Qualcomm, as one of the companies that benefited the most from the mobile revolution, is chock full of wireless patents on various subjects, which it is no doubt eager to monetize as FRAND licences to all the other parties involved in the industry, and the fees represent a huge part of its revenue.
Of course, Apple’s premise of ‘a willing licensee with a good-faith disagreement who wants nothing other than for a disinterested party to determine what terms are FRAND’ is itself a sham and a pretext. At the recent proceedings before Judge Crabb in the Western District of Wisconsin, Apple’s ‘willing licensee’ mask fell off, when it absolutely refused–even at the cost of having its case dismissed–to commit to take a license to Motorola’s SEP portfolio on whatever terms the court might determine to be FRAND. Having literally walked away, minutes before trial, from an opportunity for an adjudication as to whether Motorola had offered FRAND terms to Apple, Apple should be embarrassed–but apparently is not–to demand that the Commission divest itself of jurisdiction unless and until a ‘U.S. Court has determined [the relevant license terms] to be FRAND’.
If Apple is not a willing licensee, and in any event there is no risk of an exclusion order (or injunction) shutting down a truly willing licensee, what is the real agenda? It is to shelter the unwilling licensee–the infringer that, like Apple, has no interest at all in paying market-validated royalty rates. It is to ensure that SEP infringers can only be called to account under rules, and in fora, in which they may gain yardage, but can never lose.

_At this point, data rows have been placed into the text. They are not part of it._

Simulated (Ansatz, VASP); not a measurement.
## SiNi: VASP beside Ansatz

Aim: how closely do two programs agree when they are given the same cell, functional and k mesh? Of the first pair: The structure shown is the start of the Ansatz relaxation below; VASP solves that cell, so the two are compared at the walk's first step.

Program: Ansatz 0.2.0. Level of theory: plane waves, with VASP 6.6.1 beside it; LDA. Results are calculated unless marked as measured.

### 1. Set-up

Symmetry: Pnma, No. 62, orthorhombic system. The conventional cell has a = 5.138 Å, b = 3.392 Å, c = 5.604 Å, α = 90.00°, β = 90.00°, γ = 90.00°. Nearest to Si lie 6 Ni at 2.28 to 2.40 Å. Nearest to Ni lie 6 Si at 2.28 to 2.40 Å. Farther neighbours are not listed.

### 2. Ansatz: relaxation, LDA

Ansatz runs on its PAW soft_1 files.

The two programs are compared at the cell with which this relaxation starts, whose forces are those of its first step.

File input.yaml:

"Sham", "mask fell off", "should be embarrassed" - quite the strong wording for something as mundane as FRAND licensing fees. Qualcomm's own standard-essential patents (SEP) portfolio is huge, and Apple is using its baseband radios inside iPhones and iPads, hence its lawyers are apparently eager to nudge the licensing ship into higher SEP fees, so the patent rollercoaster has another upset passenger for the ride now.